Why This Is Happening: The construction industry is booming. Shouldn’t workers be clamoring to get in this industry?

In a way, the construction industry is a victim of its own success. It has grown so quickly in recent years that labor hasn’t been able to keep up—and the construction labor shortage statistics show it.

When a recession happens, many skilled construction workers who struggle to find jobs eventually give up and change industries—which is exactly what happened around a decade ago. Also, younger workers stopped considering construction as a future profession and opted for other fields.

So while an industry can take off overnight when demand is good, labor takes a bit longer to develop. The talented labor pool will most certainly fill up again over time if demand stays hot, but for now, construction managers will have to figure out creative ways to attract top talent.

What To Do About It: Instead of finding top talent, create it yourself. Find unskilled workers and pitch them with free training and apprenticeships to help them grow in your firm. Our step-by-step guide for doing this will help you get started, but here’s a basic rundown:

  • Look for unskilled workers with potential: During your job search, identify candidates who are unskilled (and therefore less expensive), enthusiastic (so they’re trainable), loyal (so they’ll stick around) and have shown initiative in the past.
  • Train those unskilled workers: Conduct an audit of where you are most in need of skilled labor, then set up an on-the-job training program (or pony up for formal training from a third party) and use mobile training technology to keep their skills fine-tuned during their career with you.
Case Study: In the Bay Area, firms building the $1 billion Chase Center—the future home of the Golden State Warriors—have created programs to train local residents on how to build the arena.

The New York Times describes the case of 33-year-old Jeromy Gaviola, who joined the program after struggling to find work in the area. After six weeks of training, he helped install insulation and acoustical ceiling tiles above the practice court.

2. Numbers of Tools to Help Laborers Are Increasing

The Statistics: Investment in new technologies is growing to automate manual tasks and potentially reduce headcount needs at construction firms.

The industrial automation market is expected to reach $149 billion by 2022, according to Market Research Future, and drone usage in the construction industry has surged 239 percent year over year, according to a recent report.

How It Affects Firms: Automated construction equipment and augmented reality—niche products only a few years ago—are are enjoying widespread use in construction.

SMBs had been reluctant to get involved in these innovations in the past due to their high prices, but as the technology has matured, their prices have fallen to the point that they’ve become more affordable to smaller firms.

Why This Is Happening: Automation certainly has a longer track record in construction, but the ways in which automation can assist your workers have changed.

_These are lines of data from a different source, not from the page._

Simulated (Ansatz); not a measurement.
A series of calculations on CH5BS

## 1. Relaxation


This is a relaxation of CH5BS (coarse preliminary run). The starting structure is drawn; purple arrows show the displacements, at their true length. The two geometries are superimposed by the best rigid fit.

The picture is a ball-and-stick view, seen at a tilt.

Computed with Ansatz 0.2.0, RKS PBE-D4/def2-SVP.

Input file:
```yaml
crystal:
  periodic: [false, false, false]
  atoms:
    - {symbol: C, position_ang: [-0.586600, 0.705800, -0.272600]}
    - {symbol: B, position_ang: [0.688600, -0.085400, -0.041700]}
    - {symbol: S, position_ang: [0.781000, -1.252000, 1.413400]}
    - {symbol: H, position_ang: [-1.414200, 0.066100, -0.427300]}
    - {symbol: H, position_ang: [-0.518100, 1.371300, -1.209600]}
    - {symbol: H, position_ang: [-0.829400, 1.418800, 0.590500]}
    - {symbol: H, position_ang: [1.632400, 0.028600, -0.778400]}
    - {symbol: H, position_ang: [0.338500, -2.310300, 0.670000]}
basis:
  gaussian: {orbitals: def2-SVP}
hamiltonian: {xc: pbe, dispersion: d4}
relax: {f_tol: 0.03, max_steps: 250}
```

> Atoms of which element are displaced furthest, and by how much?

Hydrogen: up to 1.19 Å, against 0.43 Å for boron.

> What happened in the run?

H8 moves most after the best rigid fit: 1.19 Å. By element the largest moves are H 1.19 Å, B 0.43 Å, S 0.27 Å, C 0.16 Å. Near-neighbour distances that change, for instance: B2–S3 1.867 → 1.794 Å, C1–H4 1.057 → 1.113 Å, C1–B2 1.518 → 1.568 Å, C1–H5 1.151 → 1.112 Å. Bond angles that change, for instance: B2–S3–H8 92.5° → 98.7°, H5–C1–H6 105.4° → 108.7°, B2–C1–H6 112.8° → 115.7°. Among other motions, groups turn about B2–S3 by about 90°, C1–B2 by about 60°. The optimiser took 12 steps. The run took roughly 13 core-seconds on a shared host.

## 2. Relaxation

  • Drones can conduct land surveys and secure job sites with minimal input from the field, freeing up your workers for other tasks.
  • Demolition robots can rip through concrete without putting your employees in dangerous situations.
  • Augmented reality is another important tool that can improve the effectiveness of your workers. They can wear heads-up displays that can relay critical information about what they’re looking at, such as temperatures or potentially unsafe conditions.
  • There’s also artificial intelligence, which doesn’t directly assist your workers but allows you to crunch all the data your firm collects and lead to actionable insights, such as how best to utilize your workers to maximize savings.

What To Do About It: Create a pilot program using some of this technology on your next project to see if it can help you.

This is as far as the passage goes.